The change in policy is part of a new rules package the Senate will consider for the session that opens next Wednesday. Senators agreed at a private retreat earlier this month to eliminate the invocations, but the change is subject to adoption of the rules.

"We respect everybody’s different levels of faith and the different religions that they support," said state Senate President Shan Tsutsui (D, Kahului). "We don’t think by us not having an invocation at the beginning of session — we’re not making any type of statement, but rather we’re respecting each individual’s religious beliefs."

The Senate formed a three-member committee last year to look into the invocation practice after the American Civil Liberties Union of Hawaii wrote to both the Senate and state House in August with complaints about "decidedly Christian prayers — with reference to Jesus Christ."

A protester was arrested for disrupting a Senate invocation last April. Mitch Kahle, president of Hawaii Citizens for the Separation of Church and State, was acquitted of disorderly conduct in November. Kahle is suing the Senate and state sheriffs, alleging he was assaulted and improperly detained.

The Senate invocation committee recommended a new policy that would have allowed the invocations to continue, with restrictions. Clergy invited to give an invocation would have been instructed that it be nonsectarian in character, that it avoid references to particular political questions and that it sidestep mention of particular deities or central figures of particular religions.

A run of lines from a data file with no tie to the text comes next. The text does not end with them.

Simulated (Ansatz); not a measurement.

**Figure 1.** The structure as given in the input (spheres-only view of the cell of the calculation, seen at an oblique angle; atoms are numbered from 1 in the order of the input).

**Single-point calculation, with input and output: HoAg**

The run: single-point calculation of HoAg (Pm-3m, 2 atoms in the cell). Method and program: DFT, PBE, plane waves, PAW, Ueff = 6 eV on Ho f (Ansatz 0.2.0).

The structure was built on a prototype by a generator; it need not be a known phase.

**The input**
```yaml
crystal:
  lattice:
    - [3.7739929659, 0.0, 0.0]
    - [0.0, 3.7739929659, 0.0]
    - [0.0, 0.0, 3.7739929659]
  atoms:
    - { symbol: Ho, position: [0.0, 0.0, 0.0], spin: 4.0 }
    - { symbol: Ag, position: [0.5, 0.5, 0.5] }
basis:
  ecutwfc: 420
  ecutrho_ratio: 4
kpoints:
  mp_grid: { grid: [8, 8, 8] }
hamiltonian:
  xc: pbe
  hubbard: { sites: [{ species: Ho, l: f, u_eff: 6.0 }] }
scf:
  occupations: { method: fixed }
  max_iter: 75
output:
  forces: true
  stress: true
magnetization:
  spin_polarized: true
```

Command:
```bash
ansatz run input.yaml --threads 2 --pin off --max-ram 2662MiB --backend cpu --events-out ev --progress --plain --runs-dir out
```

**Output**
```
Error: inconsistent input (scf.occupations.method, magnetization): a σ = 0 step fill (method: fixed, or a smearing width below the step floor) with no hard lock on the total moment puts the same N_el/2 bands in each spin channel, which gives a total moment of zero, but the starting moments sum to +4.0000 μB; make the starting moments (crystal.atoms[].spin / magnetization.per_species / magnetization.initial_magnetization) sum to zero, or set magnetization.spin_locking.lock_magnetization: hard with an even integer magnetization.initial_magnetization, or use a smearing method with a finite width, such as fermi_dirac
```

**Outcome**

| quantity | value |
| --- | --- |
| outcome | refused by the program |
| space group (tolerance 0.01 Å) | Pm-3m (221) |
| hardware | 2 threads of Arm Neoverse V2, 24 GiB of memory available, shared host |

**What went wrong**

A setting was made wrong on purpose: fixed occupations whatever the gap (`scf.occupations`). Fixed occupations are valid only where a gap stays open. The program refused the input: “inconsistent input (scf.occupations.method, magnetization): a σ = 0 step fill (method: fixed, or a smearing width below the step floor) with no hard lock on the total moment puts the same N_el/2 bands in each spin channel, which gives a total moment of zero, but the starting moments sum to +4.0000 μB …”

Senators, however, believed it would be better to end the invocations than to ask clergy to water the messages down with restrictions that might be difficult to enforce. Some senators thought it would be problematic to invite clergy and then tell them not to mention Jesus Christ or Mohammed, for example, in their prayers.

Other senators wanted to keep the invocations. "I’m disappointed that we’re choosing the route of ending the invocation," said state Sen. Will Espero (D, Ewa Beach-Waipahu). "I think it is a long, honored tradition at the state Capitol and at many other government events and functions. I would think that there would be a way for us to maintain that tradition."

State House Majority Leader Blake Oshiro (D, Aiea-Halawa Valley-Aiea Heights) said the House is looking at legal guidance from the state attorney general’s office and might also make changes to its invocation policy.

The U.S. Supreme Court, in Marsh v. Chambers in 1983, ruled that prayers at the start of each legislative day are not a violation of the establishment clause of the First Amendment to the U.S. Constitution. The court found that such prayers are deeply embedded in the history and tradition of the nation.

Daniel Gluck, a senior staff attorney at the ACLU of Hawaii, said the group is willing to work with the Senate on an invocation policy that is constitutional. The Honolulu City Council adopted a new rule this month that allows invocations that do not name any sectarian faith or proselytize.

The Rev. John Heidel, president of the Interfaith Alliance of Hawaii, said there can be great benefit in the teachings of all religions and value to interfaith messages about public policy. But he said some clergy do not honor the separation between church and state.

"Sometimes some religious groups and clergy, in particular, don’t respect that separation and try to use an invocation to manipulate public policy," Heidel said. "And that is definitely wrong. And so that is the danger, and that is why I would support this move to just get rid of it, because it’s very difficult to handle and monitor.

"Especially with free speech, how do you monitor, how do you tell somebody what to say?"

 CORRECTION: State Senate leaders will recommend an end to invocations by clergy before floor sessions. A headline in a previous version of this story said the recommendation was to halt invocations only on opening day of the Legislature.